Robert is the person who connects what HITEC sells to what HITEC delivers. In his words, he makes sure the salespeople do not sell something the company cannot fulfill on the back end. The Commissioning Engineer is the last technical hand on that promise. They are the one who validates that every wire landed correctly, every mechanical connection was run to spec, and the machine actually comes to life the way the customer witnessed it in Holland.
HITEC is growing steadily and is already planning to 2030. There is real backlog: roughly 16 units scheduled from late January through June 2026, plus another 17 units in production or installation that hit starting around mid-2026 and run into 2027. The company has been leaning on its European commissioning team to cover North America, and Europe is also covering Asia, South America, and the Middle East. This role exists to stand up a true North America capability so HITEC stops relying on a flown-in resource and can keep its delivery promise to every customer.
In the first 12 months, become a fully independent Commissioning Engineer for HITEC's Dynamic UPS units in North America. You will learn the work the way Robert builds people, side by side with the senior Commissioning Engineer, before you run units on your own. As Robert put it, "We're not just gonna hire someone and throw them in." You will work three to five commissionings alongside Joel to get the flow, then carry your own units through the full cycle: safety validation, systematic startup, troubleshooting at first power, customer witness test, and signed acceptance.
This is not the same work over and over. Every customer, every site, and every unit is different. The principles stay the same. The challenge changes job to job.
Complete each assigned Dynamic UPS unit through the full commissioning cycle within the standard 10 to 12 working-day per-unit window, from first safety check to customer-signed acceptance.

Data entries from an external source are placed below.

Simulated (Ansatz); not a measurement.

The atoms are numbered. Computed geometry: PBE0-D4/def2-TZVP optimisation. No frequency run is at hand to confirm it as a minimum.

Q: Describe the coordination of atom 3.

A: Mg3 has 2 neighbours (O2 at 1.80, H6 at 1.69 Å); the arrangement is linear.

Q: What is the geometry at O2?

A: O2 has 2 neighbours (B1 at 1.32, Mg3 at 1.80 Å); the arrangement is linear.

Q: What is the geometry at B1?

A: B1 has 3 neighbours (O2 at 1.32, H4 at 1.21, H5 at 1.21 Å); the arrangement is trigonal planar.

Lead the four to five day safety validation on every unit. Verify every wire landing against point-to-point schematic wiring diagrams and every mechanical connection against the P&ID drawings, and report all discrepancies to the Project Manager for contractor correction before any energization.
Execute the documented startup sequence per SOP, energizing switchgear, control panels, and mechanical systems systematically. Clear alarms and troubleshoot first-power faults so each unit reaches stable operation and is ready for witness testing by roughly day six.
Deliver the customer witness test alongside the client and produce the final commissioning report, including chart recordings and captures, and secure client signatures converting each unit to formal acceptance.
Reach independent commissioning capability after working three to five units side by side with the senior Commissioning Engineer, giving HITEC a second North America resource in place before the late 2026 into 2027 install volume.
Serve as a senior technical phone and screen-share resource for the field service team on units that have transitioned to service, resolving escalations remotely without requiring a return to a closed-out site.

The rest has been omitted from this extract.